Growing up, we were raised wild in a half-finished house with a view of the River and breathtaking sunsets.
In those first few winters, my parents only used the wood stove as our primary heat source.
I remember getting out of a bath and my mother standing me in front of the wood stove, wrapped in a towel to get heated and dried off.
The oil burner would be turned on on very chilly mornings, and I remember standing over the vents in a flannel Little House on the Prarie type nightgown - having the heat flow captured and billowed about my tiny frame and giggling at the warmth and silliness of the venture.
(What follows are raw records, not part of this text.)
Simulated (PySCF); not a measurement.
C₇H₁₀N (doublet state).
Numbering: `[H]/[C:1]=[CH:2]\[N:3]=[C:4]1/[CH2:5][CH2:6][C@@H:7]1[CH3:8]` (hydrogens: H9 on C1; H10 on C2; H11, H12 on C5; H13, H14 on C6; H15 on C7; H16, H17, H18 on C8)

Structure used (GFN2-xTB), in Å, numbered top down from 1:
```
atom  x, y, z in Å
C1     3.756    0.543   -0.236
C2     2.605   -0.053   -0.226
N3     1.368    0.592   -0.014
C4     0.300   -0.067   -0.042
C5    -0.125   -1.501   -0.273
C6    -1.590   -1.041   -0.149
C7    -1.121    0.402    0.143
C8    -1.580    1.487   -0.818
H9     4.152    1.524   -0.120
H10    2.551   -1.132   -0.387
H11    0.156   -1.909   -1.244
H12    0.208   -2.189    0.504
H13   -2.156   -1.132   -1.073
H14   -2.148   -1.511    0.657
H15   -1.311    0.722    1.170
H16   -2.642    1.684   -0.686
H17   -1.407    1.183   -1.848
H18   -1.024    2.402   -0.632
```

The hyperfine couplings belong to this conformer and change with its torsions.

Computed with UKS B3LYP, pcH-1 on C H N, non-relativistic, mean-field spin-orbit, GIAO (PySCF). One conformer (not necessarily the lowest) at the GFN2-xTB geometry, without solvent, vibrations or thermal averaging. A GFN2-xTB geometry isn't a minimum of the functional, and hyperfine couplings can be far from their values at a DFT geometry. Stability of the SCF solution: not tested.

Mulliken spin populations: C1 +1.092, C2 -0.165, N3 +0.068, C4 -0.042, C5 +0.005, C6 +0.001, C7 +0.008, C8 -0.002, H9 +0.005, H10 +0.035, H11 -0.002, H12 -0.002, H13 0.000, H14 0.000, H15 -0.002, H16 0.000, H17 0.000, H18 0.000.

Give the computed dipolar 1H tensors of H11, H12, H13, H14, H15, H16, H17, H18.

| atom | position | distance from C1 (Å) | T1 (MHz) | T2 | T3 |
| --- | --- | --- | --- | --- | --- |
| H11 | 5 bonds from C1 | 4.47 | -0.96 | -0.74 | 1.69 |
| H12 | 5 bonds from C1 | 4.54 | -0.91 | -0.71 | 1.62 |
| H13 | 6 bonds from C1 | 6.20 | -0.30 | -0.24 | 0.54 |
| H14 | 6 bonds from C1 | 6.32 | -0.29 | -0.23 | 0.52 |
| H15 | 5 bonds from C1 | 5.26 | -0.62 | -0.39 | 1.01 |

After my father left, I remember having to stack the cordwood in the fall and using an axe to make kindling. My mother was afraid of using the stove and not being allowed to turn the heat on when we came home alone after school.
I remember my father took most of the furniture when he left, and having a plastic trash bag as a window curtain and only a wired bulb for light in the bathroom.
I remember in the summers, the house was filled with fleas from Molly, the Scottie Dog, and Sophie, the fluffy calico cat.
Daily going into the basement to get jugs of water and wiping off fleas from my ankles once back in the kitchen.
We needed to buy or fill water jugs for consumption. A tap on the causeway in front of the lodge restaurant was where most islanders got their water spring through fall.
The Jug filling process in our home consisted of using old water jugs, going to the causeway tap to refill them, and then putting them in the trunk of my mother’s old bomb-beater-rusted car.
It felt like an adventure when I was young, and as I got older, it felt like a shame.
My mom might buy more full jugs from the market in the winter. But while the weather was good and before the tap at the causeway was shut off, that is where we got our water.
Looking back, I don’t know why they didn’t just get a huge container and put it in the kitchen or the basement. But it was always a haphazard process in our house, never efficiency or forethought.
The house water was from a brackish well, only suitable for bathing and quick to rust out pipes and water heaters.
There was always sand in the house and dog and cat hair.
Molly the Scottie Dog tied to a large old-fashioned milk can - if we went to my grandmother’s in Dorchester for a weekend.
Tied to that can on a short leash, with newspaper spread to one side and water and food to the other.
Coming home and the smell of dog piss and poop, Molly frenzied and whimpering to see us. Sophie, the cat, is unscathed.
When Sophie first found us, it was the day my paternal grandfather died. She was up on the roof mewing at the house on Calumet, where we lived until November of 78.
My father, having grown up in my grandfather’s veterinary practice-did not like cats. He had had to manhandle them too much and knew how ferocious they could be.
But this cat - while it always seemed to freak him out a bit - he felt was a reincarnation of - or sent to us by his father- and we were allowed to keep her.
I remember wanting to name her fluffy tail and mom saying what about Sophie - and Sophie it was.
Mom always having good taste in names.
When we first moved into that house with plywood floors, countertops, un-trimmed windows, and an unfinished deck, the cat got confused and wandered far into the beach parking lot.
I remember watching from the window my father driving over to the lot and scooping the cat into the car - one of the few fond memories I have of my father.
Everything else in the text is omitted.